The draft memo could have circumvented federal and state anti-discrimination laws and opened the door to widespread discrimination, including denying jobs, adoption, government services, and harassment against LGBTQ teachers, faculty, and students.

The executive order outlined in the memo has not yet come to fruition. However, similar bills using the misnomer of “Religious Freedom Restoration Act” are being submitted in state legislatures across the country. But who is calling for these invasive laws? Not who you might think.
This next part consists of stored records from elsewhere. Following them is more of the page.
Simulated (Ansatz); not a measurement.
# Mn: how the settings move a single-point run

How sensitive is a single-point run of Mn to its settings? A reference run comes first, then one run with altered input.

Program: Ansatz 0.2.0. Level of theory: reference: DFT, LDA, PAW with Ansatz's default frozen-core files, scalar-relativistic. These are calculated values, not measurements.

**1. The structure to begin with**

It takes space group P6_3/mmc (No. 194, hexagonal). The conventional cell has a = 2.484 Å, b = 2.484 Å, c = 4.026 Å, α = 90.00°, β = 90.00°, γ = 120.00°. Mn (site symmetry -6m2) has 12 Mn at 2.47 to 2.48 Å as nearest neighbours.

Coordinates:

There is near consensus among religious groups on the issue of religiously based service refusals. Roughly six in ten (61 percent) Americans oppose allowing a small business owner in their state to refuse to provide products or services to gay or lesbian people, if doing so violates their religious beliefs. That includes not only large majorities of groups who strongly support same-sex marriage, including Unitarian/Universalists (87 percent), Buddhists (76 percent), and Jewish Americans (72 percent), but also majorities of even major religious groups who are divided over or opposed to same-sex marriage.

Why don’t people of faith support discrimination against LGBTQ people? Simply put, it’s because discrimination is not a religious value. Refusing to sell a product or provide a service doesn’t make anyone a better Christian, Jew, Muslim, or any other faith. In fact, for many of these faiths, the test of faith is not who is excluded, but who is included and cared for.

The prophet Isaiah called out people for participating in ostentatious displays of worship while harming the needy among them. Isaiah clearly stated that God much favors justice to be done than loud proclamations of faith.

Is not this the fast that I choose: to loose the bonds of injustice, to undo the thongs of the yoke, to let the oppressed go free, and to break every yoke? Is it not to share your bread with the hungry, and bring the homeless poor into your house; when you see the naked, to cover them, and not to hide yourself from your own kin? (Isaiah 58: 6-7)

In one of Jesus’ best-known parables, he divides the people of earth up into two categories, those who helped and served the hungry, the homeless, the stranger, and the prisoner, and those who did not.

Then he will say to those on his left, “Depart from me, you who are cursed, into the eternal fire prepared for the devil and his angels. For I was hungry and you gave me nothing to eat, I was thirsty and you gave me nothing to drink, I was a stranger and you did not invite me in, I needed clothes and you did not clothe me, I was sick and in prison and you did not look after me.’” (Matthew 25:41-43)

For Christians who claim to follow the bible, the message is clear; being a person of faith means you help those in need.

It is in keeping with scripture passages and stories like these that faith leaders are speaking out against discrimination against anyone, including LGBTQ people. In Texas, while Lt. Gov. Dan Patrick promoted a bill to anti-LGBTQ faith leaders that would restrict public accommodations for transgender people among, dozens of faith leaders held a press conference at the Texas Capitol, denouncing the discrimination in the proposed bill.

This movement for faith for justice is not new, and in fact has deep roots in our country’s history. Since 2013, the Rev. William Barber has led the Moral Mondays movement in North Carolina. Moral Mondays holds faithful witnesses at the North Carolina capitol, focusing on LGBTQ justice as well as immigrant and worker’s rights, criminal justice, environmental issues and others.

Before Rev. Barber, Christian history has witnessed Dorothy Day, the Rev. Dr. Martin Luther King Jr., James Cone, Walter Rauschenbusch, Archbishop Desmond Tutu, Dietrich Bonhoeffer, Archbishop Oscar Romero, Margaret Wedgwood Benn, St. Francis of Assisi, and so many others, calling us to live out our faith in a way that builds people up, rather than tear down.

Faith leaders will continue to heed the call for justice and care for those who are being harmed by so-called “religious freedom” laws. We will call for a faith marked by love and justice, rather than by discrimination and exclusion. We are not just fighting for the soul of our country, but the future of our faith.